Hakobune – The Last Of Our Time Together (Past Inside The Present, 2019)

Whenever I go away I have a tendency to get somewhat attached to the places I’ve stayed in or the cars I’ve driven. It’s a peculiarity of mine; I won’t necessarily miss them when I’m gone but I find the moment of departure, especially if I’ve been somewhere for a decent period of time, to be quite difficult. There’s something oddly poignant to me in being the last person out of the holiday let, giving it that final sweep for leftover items and pulling the door closed for the last time. Cars are especially hard to give up once you’ve become accustomed to them and have your little adventures from within their confines. They’re not home, they’re not our vehicle, but they were our responsibility, and they looked after us well: there’s something bittersweet about that parting.

I savour those little moments because there is a certainty to that finality, a knowledge that this will be our last interaction, and that I should recognise it as such. Time seems to politely recede for a short while, just enough to enhance the intimacy of the moment but not far enough to forget its presence. Inexorable force moves along: trains to take, flights to catch, homes to return to, life to live.

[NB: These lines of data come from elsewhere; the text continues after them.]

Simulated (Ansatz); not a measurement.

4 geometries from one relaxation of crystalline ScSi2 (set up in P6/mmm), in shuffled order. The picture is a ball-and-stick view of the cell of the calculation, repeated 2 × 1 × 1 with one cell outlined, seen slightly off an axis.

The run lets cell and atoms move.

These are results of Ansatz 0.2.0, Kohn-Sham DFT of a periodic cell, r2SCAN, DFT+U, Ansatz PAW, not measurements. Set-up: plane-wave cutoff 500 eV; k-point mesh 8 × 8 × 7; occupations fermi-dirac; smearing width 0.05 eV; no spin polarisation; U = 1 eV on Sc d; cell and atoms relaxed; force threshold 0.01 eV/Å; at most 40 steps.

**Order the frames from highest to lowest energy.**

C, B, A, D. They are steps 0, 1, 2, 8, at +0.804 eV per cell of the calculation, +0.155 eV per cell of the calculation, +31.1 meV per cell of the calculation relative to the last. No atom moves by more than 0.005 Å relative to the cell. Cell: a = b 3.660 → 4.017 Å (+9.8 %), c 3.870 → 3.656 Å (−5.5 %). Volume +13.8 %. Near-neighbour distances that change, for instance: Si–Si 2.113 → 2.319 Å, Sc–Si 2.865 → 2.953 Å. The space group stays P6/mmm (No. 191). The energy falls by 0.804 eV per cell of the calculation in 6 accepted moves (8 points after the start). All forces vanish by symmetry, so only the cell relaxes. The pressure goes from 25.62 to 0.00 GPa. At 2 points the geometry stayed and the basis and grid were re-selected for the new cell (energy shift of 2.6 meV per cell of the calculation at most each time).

This is the nature of “Slowing Expansion”, the billowing drone curtains of its soft contents gently breathing in the winds of change and fortune. It moves with a graceful energy, yet purposeful, its surprisingly genteel airs awash with drone glow as the light seems to slip. Radiance drains from the scene yet it resists like the colours extracted from a sunset, some sense of surging goodness capped in prismatic bending to bathe the soul one in its final moments.

Then it’s time. “The Last of Our Time Together” is as quietly upsetting as its namesake, piano strokes decaying into melancholic smears like tears smudging over cheekbones. It croons with an ache, distant and intractable, drones humming with a palpable malaise that hang heavy over this weighted moment. It feels denser somehow, texturally stuffy and leaden; tones ring out across its mired span like the shockwaves of some brilliant instant shattering through time and space. There’s no room to move, trapped gorgeously between collapse and continuation, the world crumbling and yet bulldozing onwards all the same.

This is just classic Takahiro, effortless and beautiful. It might have something of a foreboding title and intimidating artwork, but don’t let that deceive you. On the inside this is as soft and fragile as the rest of us, just trying to hold its own against heartbreaks both major and minor.